Background
Henry L.Hardenbergh was born in 1847 in Brunswick, New Jersey, United States.
Henry L.Hardenbergh was born in 1847 in Brunswick, New Jersey, United States.
At the age of eighteen he entered the New York office of D. Lienau as a student-draftsman, and after five years of training, set up his own office in the city in 1870. His first important commission received during the next year was for a Grammar School at Rutgers, N. J., followed later by a Library and Chapel for the school.
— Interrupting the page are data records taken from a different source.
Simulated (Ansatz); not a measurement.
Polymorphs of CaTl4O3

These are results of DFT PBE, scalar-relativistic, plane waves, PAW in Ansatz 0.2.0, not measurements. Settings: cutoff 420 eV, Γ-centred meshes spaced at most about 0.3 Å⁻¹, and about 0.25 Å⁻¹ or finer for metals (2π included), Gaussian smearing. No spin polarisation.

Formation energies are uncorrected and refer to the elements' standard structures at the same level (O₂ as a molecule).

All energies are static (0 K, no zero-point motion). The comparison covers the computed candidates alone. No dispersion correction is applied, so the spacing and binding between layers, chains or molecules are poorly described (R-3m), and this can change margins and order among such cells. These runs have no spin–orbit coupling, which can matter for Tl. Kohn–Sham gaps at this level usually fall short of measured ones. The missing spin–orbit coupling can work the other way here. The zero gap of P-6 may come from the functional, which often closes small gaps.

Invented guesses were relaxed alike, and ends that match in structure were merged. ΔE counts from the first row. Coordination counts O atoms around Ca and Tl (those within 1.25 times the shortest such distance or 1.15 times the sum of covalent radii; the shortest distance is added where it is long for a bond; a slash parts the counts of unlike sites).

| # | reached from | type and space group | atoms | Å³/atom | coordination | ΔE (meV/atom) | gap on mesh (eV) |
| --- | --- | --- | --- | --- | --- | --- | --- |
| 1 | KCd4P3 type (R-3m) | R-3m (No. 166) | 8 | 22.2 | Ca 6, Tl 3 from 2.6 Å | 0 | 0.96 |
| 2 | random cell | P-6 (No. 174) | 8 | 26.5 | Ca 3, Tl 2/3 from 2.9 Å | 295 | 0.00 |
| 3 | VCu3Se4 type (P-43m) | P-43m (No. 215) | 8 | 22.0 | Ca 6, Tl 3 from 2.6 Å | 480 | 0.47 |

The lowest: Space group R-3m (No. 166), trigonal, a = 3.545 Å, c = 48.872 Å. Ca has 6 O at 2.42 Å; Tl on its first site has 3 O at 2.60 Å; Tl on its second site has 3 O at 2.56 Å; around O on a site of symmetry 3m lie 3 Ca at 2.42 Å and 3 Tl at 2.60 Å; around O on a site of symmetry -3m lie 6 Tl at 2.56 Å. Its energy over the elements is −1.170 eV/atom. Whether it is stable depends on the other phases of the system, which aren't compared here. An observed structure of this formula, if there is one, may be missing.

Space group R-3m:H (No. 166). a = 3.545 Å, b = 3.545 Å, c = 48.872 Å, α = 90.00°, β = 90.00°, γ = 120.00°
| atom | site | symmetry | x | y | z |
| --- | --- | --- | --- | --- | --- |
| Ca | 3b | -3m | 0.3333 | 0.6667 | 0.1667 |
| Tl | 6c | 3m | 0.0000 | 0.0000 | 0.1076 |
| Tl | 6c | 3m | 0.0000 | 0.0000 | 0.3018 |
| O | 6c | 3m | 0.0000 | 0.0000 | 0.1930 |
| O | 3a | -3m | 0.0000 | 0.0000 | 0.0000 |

During the early eighties Mr. Hardenbergh won recognition in designing the Dakota Apartment House at Central Park West and 72nd Street. Completed in 1884 it was considered the most notable example of its type in the city at that time, and was followed a few years later by the Adelaide Apartment House at 635 Park Avenue. As his practice increased Mr. Hardenbergh planned larger and more important works in the city, including noted hotels of that period and several office and business structures. Among these were Hotel Albert on University Place, 1883; Western Union Telegraph Company buildings on Broad Street and at 23rd and Fifth Avenue, 1884; Astor Office Building on Wall Street, 1885; London and Lancashire Insurance Building, William Street, 1890; Waldorf Hotel on Fifth Avenue at 33rd Street, 1892; the new Astor Hotel at 34th Street, 1896; Manhattan Hotel, 42nd Street, 1896, and the Marinique on Broadway at 33rd Street, 1897. The Raleigh Hotel in Washington, D. C., 1898, and the new Willard there completed about the same time, added to Mr. Hardenbergh’s reputation in that field of work, while the Plaza Hotel in New York at 59th Street and Fifth Avenue, built about 1906, and the new Copley Plaza in Boston, opened in 1912, were his outstanding achievements in architecture.
Throughout his long career a member of the New York Chapter, A.I.A. and advanced to Institute Fellowship in 1887, Mr. Hardenbergh was also active in the Architectural League of New York, and in 1901 elected president of the organization. In 1910 he was elected an associate of the National Academy of Design, and one of the founders of the American Fine Arts Society and New York’s Municipal Art Society.